The Big Game is where Cal heroes are made, where names are put on plaques afterwards. Plaques! Players whose talent bubbles up for one game of greatness can cement their name for an entire career of greatness. With plaques! Steven Levy, Jewish Athlete Of The Year at Don Bosco Prep in New Jersey, is one such player. In the 2005 Big Game, Steve Levy had these numbers:
Passing Att-Cmp-Int Yds TD Long Sack
Levy, Steve 18-10-1 125 1 56 2
In his entire career, he only threw 62 passes, completing 39 for 439 yards. So, he had approximately 30% of his pass attempts and yards in this game alone. The story of the 2005 Big Game is Steve Levy. And the story of Steve Levy is the 2005 Big Game.
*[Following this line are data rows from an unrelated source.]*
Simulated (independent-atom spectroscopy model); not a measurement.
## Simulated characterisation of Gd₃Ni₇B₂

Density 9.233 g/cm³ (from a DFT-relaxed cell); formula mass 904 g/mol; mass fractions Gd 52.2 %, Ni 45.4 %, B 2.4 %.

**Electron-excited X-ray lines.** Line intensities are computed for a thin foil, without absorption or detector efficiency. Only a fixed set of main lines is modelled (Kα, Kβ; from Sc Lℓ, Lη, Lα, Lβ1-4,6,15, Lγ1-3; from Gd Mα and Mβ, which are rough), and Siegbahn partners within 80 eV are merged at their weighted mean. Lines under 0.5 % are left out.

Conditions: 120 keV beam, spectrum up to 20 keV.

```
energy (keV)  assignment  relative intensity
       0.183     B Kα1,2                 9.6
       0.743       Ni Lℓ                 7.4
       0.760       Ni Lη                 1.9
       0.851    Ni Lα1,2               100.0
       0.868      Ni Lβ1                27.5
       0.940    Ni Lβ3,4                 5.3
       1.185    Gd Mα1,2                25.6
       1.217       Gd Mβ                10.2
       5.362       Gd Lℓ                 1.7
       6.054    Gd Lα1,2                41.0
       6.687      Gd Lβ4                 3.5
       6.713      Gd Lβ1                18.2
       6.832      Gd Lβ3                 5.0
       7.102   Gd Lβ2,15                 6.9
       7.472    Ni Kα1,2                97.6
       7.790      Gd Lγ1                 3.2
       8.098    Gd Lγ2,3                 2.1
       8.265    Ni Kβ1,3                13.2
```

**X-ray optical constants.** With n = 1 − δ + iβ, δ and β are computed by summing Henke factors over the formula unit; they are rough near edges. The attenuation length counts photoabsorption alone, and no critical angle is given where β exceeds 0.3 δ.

The story of Steve Levy's career, besides his glass smashing arm, was his Big Game arm. Most notably on a 56 yard TD bomb to a young DeSean Jackson:
Join me after the jump for more memories of the 5th best Big Game of the Decade, the 2005 Big Game.
Honestly, the story of the 2005 Big Game is one that would resonate with many Cal Big Game teams: trying to salvage a rough patch of the season. Like many years, Cal was coming into the Big Game off of a loss. And not just any loss, but one of the roughest losses of the year (a fairly rough year). The story of that brutal USC loss really starts many weeks earlier with the Sacramento State game. Cal dominated the game, 41-3 with Marshawn Lynch running for almost 150 yards. However, it was ultimately a Pyrrhic victory as one QB got injured, another proved himself to be wholly incompetent, and the third was, well, the best Jewish athlete in all of New Jersey:
Jeff Tedford's best quarterback probably is out for the season. His junior college project couldn't hit the broad side of a receiver, and California finished the season opener behind a third-string passer who played fullback last season.
No wonder the 19th-ranked Golden Bears and their coach didn't look particularly excited about their 41-3 victory over Sacramento State on Saturday.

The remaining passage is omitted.